When English professor Amanda Davis died in a plane crash, no
one at Mills was prepared for it. Now, just over a year later,
Davis is being remembered by many for her warmth, her intelligence,
and her goodwill.
Just barely 32 years old, Davis and both of her parents died on
March 14, 2003, in Asheville, N.C. while on a promotional tour, in
a plane being piloted by her father. Just before her death she had
published her second work, Wonder When You’ll Miss Me, and been put
on tenure-track at Mills, after starting in the fall semester.
“Amanda created friendships and made a difference,” said English
professor Elmaz Abinader. “She really helped the English department
think differently and was a huge part of the process for the new
major. We refer still to points she raised and the ways in which
she brought them forward.”
“As the youngest member of our faculty, she allowed us to feel
new again,” Abinader said.
Elizabeth Sosa, MFA creative writing candidate and a student of
Davis, said, “She was amazing. She was very accessible as a
professor.” Sosa said Davis was passionate about students’ work,
often spending extra time helping them with their writing. “As new
writers, you’re confidence isn’t always there yet,” but she said
Davis helped everyone feel good about what they were doing.
Sosa was one of about a dozen students that gathered last week
to remember Davis. “It wasn’t as much a memorial as it was just
enjoying each other’s company,” she said.
“She was just full of life,” said Cornelia Nixon, another fellow
English professor, who has given four eulogies in three different
states for her friend Davis. The two quickly became friends as well
as colleagues after Davis applied for the position at Mills. Nixon
said she quickly grabbed the copy of Davis’s first book Circling
the Drain that was with her application, and then jumped at the
chance to meet her that summer in New York. They hit it off, and
what was supposed to have been lunch turned into a whole afternoon
together around the city.
“It’s been a long time since I liked anyone that much on first
meeting,” Nixon said.
Their friendship only strengthened when Davis was hired at Mills
and moved into an office just a couple of doors down. One day Nixon
was having trouble with prescription eye drops, Davis dropped her
work, made phone calls and searched the Internet for answers, and
drove Nixon home.
“She didn’t do anything halfway.”
The walls of Nixon’s office are dotted with a few different
pictures, including one she said showed Davis’s characteristic
attitude: relaxing with her feet up on the desk, but still working
on the keyboard in her lap with a smile playing across her
“Really she seemed about 19 in some ways, and she was incredibly
bright,” Nixon said. “We were all affected by her loss.” She said
Davis’s students refused to meet in the building after her death,
meeting instead at one of their houses.
President Janet Holmgren said although Davis had only been with
Mills for a year, “In that year, she burned so bright. She was just
a bundle of energy.”
The 2003 senior class gifts included two benches in front of the
pond by the music building: one for Davis and one for Suzanne
Adams, a trustee who also died last year.

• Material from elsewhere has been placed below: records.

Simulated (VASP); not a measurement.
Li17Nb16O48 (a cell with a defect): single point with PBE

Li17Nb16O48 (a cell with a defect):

Both of Davis’s parents were professors, and her father had
dreamed of learning to fly. The oldest of three children, Davis and
her brother and sister had given their father flying lessons for
his sixtieth birthday.
Davis’ first collection of 15 short stories, Circling the Drain
was published in 1999. Her novel, Wonder When You’ll Miss Me, was
published in 2003 just before her death.